By the end of the scene, Julien has won. Convinced, or bullied, his friends agree to the trip. In Becker’s universe, this is not necessarily a happy outcome. His films are filled with both loners and couples who want nothing more than to “find their place and stay put,” and yet for whom settling down—making a home—is a fraught and insecure operation. One of the only vocal outbursts we hear from Max (Jean Gabin), the aging, habitually subdued gangster in Touchez pas au grisbi (54), comes when he’s berating his clumsy sideman Riton (René Dary) for making a slip that could cost him the stolen small fortune on which he’s staked his retirement. He craves the kind of easy, unhurried life he’s been acting out with Riton throughout the hushed scene during which that outburst comes—inviting him up to his pristine apartment; boasting about the place’s quietness; laying out toast for the two of them with butter and pâté.

The couple at the center of Casque d’Or (52)—a Belle Époque courtesan (Simone Signoret) and the blacksmith who’s killed her gangster lover in a knife fight—attend just as solicitously to making coffee and reading the paper during the brief domestic idyll they enjoy midway through that film. (They’ve gone into hiding at a farmhouse outside Paris.) In comparison, the financially pressed and emotionally turbulent Parisian couples at the center of Antoine and Antoinette (47) and Eduard and Caroline (51) lead enviably settled lives. But they still crave more domestic security than they have, and the movies they inhabit scrutinize the moods and rhythms of their time at home together: their meals; their arguments; their handling and mending of clothes; their interventions with the radio; the ebbing and flowing of their attraction to one another. (At the end of both those movies, these lifestyles are given an expiration date when the couple in question is promised a windfall of cash.) To watch these movies in succession is to be immersed in a world where small pleasures are counted dearly and petty slights sting hard—where the habits, routines, and daily indignities and frustrations that shape a life are emphasized rather than downplayed or ignored.

rendez vous in july

Rendez-vous in July

For decades, Becker himself was a relatively ignored figure. This year, he’s been getting a welcome upsurge of attention. Gaumont’s restoration of Rendez-vous in July premiered in the Classics section of May’s edition of Cannes, and Antoine and Antoinette is one of a handful of classic French studio productions screening at this month’s New York Film Festival. This summer, eight of Becker’s thirteen features, including early rarities like Falbalas (45) and Groupi mains rouge (43), played at the festival Il Cinema Ritrovato in a retrospective named after the quality Serge Daney saw represented in Becker’s great, late prison escape film Le Trou (60)—“the very idea of freedom.”

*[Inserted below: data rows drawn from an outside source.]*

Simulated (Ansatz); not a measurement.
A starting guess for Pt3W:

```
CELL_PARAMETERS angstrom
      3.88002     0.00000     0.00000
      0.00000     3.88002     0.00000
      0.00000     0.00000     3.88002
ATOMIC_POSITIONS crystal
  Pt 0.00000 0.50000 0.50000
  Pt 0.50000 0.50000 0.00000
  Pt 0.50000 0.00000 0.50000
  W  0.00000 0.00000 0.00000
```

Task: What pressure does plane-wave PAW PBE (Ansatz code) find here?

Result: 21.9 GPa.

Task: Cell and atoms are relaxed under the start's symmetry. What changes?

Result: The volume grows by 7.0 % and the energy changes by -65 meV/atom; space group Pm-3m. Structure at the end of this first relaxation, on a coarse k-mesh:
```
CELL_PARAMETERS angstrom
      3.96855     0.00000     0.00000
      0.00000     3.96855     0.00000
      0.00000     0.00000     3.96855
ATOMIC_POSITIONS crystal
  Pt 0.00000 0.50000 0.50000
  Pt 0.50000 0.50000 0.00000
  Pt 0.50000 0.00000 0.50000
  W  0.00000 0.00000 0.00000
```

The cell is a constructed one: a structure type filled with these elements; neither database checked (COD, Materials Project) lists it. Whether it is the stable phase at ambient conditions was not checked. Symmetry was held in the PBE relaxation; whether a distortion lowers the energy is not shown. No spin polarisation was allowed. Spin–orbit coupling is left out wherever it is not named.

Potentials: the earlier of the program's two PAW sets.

The director and scholar Bertrand Tavernier’s documentary My Journey Through French Cinema, which occasioned this series at the NYFF and opens theatrically next spring, begins with a 20-minute-long tribute to Becker, whose early feature Dernier atout Tavernier considers one of his first memorable encounters with the movies. Tavernier’s description of Becker has a deeply familiar tone that suggests lifelong admiration, and he can be forgiven some sentimentality: “To me,” he muses at one point over footage from Antoine and Antoinette, Becker “had a sense of common decency… which implies ordinary acts of mutual aid and trust, minimal but basic social ties. Not an ethic, but a spontaneous sense of what should and shouldn’t be done.”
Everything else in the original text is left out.